Li Lihong’s practice brings together the art of traditional Chinese porcelain and contemporary western iconography in distinctive sculptural hybrids.
Chinese artist Li Lihong was born in Jingdezhen in Jiangxi province, a region historically known for producing the country’s finest traditional porcelain, including for the collections of royal emperors and for export.
Li Lihong studied at the Academy of Arts and Design, Tsinghua University of Beijing, where he graduated with a BFA in 1996. In 2005, he gained his MFA at the Jingdezhen Ceramics Institute. Li Lihong has learned from ceramic art grand master Qin Xiling. He lives in Shanghai, where he is professor of Chinese porcelain work at Fudan University.
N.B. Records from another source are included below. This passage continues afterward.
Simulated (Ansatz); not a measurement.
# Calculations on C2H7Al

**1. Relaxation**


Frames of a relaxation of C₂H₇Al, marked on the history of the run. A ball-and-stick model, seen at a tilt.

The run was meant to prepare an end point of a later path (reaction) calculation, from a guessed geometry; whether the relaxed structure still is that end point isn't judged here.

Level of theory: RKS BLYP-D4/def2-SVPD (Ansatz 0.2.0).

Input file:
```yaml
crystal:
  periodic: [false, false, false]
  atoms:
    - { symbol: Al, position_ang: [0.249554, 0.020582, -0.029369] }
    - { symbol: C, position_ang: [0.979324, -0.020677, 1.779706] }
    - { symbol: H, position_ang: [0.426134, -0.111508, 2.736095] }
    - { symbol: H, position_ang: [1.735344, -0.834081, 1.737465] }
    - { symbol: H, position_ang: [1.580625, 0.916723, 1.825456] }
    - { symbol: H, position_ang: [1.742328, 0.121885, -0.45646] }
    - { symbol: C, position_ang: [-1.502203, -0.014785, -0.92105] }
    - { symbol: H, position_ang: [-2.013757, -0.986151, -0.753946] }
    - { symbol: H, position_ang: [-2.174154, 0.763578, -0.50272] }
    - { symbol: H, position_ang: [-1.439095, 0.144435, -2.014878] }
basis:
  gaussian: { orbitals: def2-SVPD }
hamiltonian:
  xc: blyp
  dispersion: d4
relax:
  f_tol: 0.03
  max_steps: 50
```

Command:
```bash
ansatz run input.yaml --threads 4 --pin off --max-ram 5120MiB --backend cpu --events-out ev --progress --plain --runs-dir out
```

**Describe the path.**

Li Lihong is known for his distinctive porcelain sculptures, which combine traditional Chinese ceramic arts and stylised imagery with western cultural iconography.
Incorporating the instantly recognisable logos of global brands such as McDonald’s, Nike, Mickey Mouse, Coca-Cola, the Michelin Man, and Apple, as well as currency symbols, numerals, and Chinese stars, Li Lihong examines the intertwining of cultures, politics, and economies in an increasingly globalised world.
Li Lihong’s practice can be seen to sympathise with the 20th-century Pop art movement in the west, where everyday objects, advertising, and cultural references made their way into artworks as a defiant response to traditional outlooks and approaches to fine art. Li Lihong’s works further subvert these concerns, ascribing capital and cultural value to the inherent mass-produced nature of the brands they mimic. Juxtaposing symbols of consumerism with traditional earthenware processes, the artist makes subtle references to China’s own historic export and global trade of valuable porcelain wares.
McDonald’s - One Hundred Kids Play (2007) comprises the distinctive golden arches rendered in porcelain—albeit covered in the artist’s illustrations of cherub-like children painted in the traditional Chinese aesthetic. McDonald’s opened its first restaurant in China in 1990, in Shenzhen, during a period of increasing American economic presence in the country following the end of the Cultural Revolution in 1976.
Li Lihong’s ‘Apple China’ series (2007—ongoing) presents the American multinational tech company’s iconic fruit logo in lustrous silver or gold, the bitten interior revealing blue and white waves. Other variations see the entire surface of the apple painted in blue and white imagery such as dragons and clouds, with the bite a plain block colour. Lihong’s Apple China series speaks to globalisation and the entangled international manufacturing chain—with Apple today having a significant manufacturing base in China, as well as retail operations for Chinese consumers.
Selected solo exhibitions by Li Lihong include Galerie LOFT, Paris (2020); Consumption Era, 3D Printing Center, Jingdezhen (2018); and Vigor — China, ART LABOR Gallery, Shanghai (2015).
Selected group exhibitions include Marc Leuthold & Li Lihong: Hand & Machine, ART LABOR Gallery, Shanghai (2019); Art & Peace — The Exhibition of Contemporary Chinese Works of Art, Museum Africa, Johannesburg (2019); Five at Nine, Hollis Taggart, New York (2018); Art & Peace — An Exhibition of Contemporary Chinese Art, Mall Gallery, London (2017); Perception of China, Art and Peace: Exhibition of Contemporary Chinese Art Works, Helsinki SubCenter, Finland (2017); 10 Years of Love, ART LABOR Gallery, Shanghai (2017); Earth, Fire and Life: Six Thousand Years of Chinese Ceramics, Maxwell Museum of Anthropology, Albuquerque, New Mexico (2016); Disney 90th Anniversary: When Disney Meets Contemporary Art, HOW Museum, Wenzhou and Guangzhou Baiyun International Convention Center (2014); and The New Blue and White, Museum of Fine Arts, Boston (2013).
Li Lihong has exhibited in events including the 5th Annual Ceramic Art Biennial, China (2016); 6th Shanghai Biennale (2006); 2nd Beijing International Art Biennale (2005); and the 3rd World Ceramic Biennale, Icheon (2005).
Li Lihong has participated in international art fairs including The Armory Show, New York (2011); SOFA New York (2011), SOFA Chicago (2008, 2007); Asian Contemporary Art Fair, New York (2008, 2007); and Shanghai Art Fair (2006).
Li Lihong’s works are held in collections worldwide, including at the Guangdong Museum of Art, Guangzhou; Shanghai Art Museum; Bank of Singapore; Victoria & Albert Museum, London; Durham University Museums, U.K.; and Brigham Young University Museum of Art, Utah.